Secret Service Agents and presidential staff struggle to carry John Kennedy's casket up stairs into Air Force One at Love Field.
Coffin used to transport Kennedy's body sunk at sea
June 1, 1999
Web posted at: 5:33 p.m. EDT (2133 GMT)
WASHINGTON (AllPolitics, June 1) -- At the Kennedy family's insistence, the polished bronze casket used to carry President John F. Kennedy's body
from Dallas to Washington was dumped into the ocean in 1966, according to newly released documents from the National Archives.
Its whereabouts had long been a mystery and questions lingered about the casket after Kennedy's burial at Arlington National Cemetery in a mahogany
coffin following his assassination in Dallas on November 22, 1963.

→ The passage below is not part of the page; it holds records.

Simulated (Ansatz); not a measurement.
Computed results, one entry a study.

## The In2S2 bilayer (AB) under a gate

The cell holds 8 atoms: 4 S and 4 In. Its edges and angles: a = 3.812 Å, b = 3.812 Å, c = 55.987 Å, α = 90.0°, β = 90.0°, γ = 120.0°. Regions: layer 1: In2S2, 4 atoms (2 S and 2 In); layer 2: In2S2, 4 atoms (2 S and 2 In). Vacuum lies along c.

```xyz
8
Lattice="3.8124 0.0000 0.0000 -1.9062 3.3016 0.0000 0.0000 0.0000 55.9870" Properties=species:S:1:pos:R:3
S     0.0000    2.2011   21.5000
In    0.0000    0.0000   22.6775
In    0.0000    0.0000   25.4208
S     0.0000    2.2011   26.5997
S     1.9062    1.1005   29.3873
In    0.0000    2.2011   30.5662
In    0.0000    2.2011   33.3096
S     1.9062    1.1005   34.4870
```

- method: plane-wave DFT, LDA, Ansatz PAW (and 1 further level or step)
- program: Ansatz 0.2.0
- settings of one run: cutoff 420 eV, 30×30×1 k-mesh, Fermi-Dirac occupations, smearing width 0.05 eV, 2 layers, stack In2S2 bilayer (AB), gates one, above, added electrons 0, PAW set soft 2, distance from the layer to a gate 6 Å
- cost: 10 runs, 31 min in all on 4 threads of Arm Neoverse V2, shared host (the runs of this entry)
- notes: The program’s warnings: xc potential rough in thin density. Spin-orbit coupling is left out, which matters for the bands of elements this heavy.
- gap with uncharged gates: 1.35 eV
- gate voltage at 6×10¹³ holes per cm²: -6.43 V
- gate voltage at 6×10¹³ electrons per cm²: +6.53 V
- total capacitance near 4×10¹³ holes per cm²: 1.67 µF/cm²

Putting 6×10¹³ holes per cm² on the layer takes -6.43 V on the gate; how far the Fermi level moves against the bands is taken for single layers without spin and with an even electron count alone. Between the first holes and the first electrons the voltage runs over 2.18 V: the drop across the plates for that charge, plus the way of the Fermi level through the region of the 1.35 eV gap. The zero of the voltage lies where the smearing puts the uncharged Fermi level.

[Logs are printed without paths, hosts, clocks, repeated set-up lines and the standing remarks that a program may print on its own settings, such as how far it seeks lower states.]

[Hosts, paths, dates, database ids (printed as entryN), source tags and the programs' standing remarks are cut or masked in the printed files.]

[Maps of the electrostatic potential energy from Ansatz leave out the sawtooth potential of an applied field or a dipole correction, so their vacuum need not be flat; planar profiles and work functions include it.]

"I think it belongs to the family and we can get rid of it any way we want to," Robert Kennedy, the president's brother and the former attorney
general, told Lawson Knott, the administrator of the General Services Administration, according to a memo recounting their February 1966 telephone
conversation.
"What I would like to have done is take it to sea," Kennedy told Knott. "I don't think anybody will be upset about the fact that we disposed of
it."
There were concerns that the casket was government property since the government purchased it from Dallas undertaker Vernon Oneal. The casket, lined
with brushed satin, was replaced because it was damaged. It was also unclear whether it was covered by a law that made certain items of evidence
related to the Kennedy assassination government property.
Researchers of President Kennedy's assassination consider the coffin evidence that should not have been destroyed, including author David Lifton.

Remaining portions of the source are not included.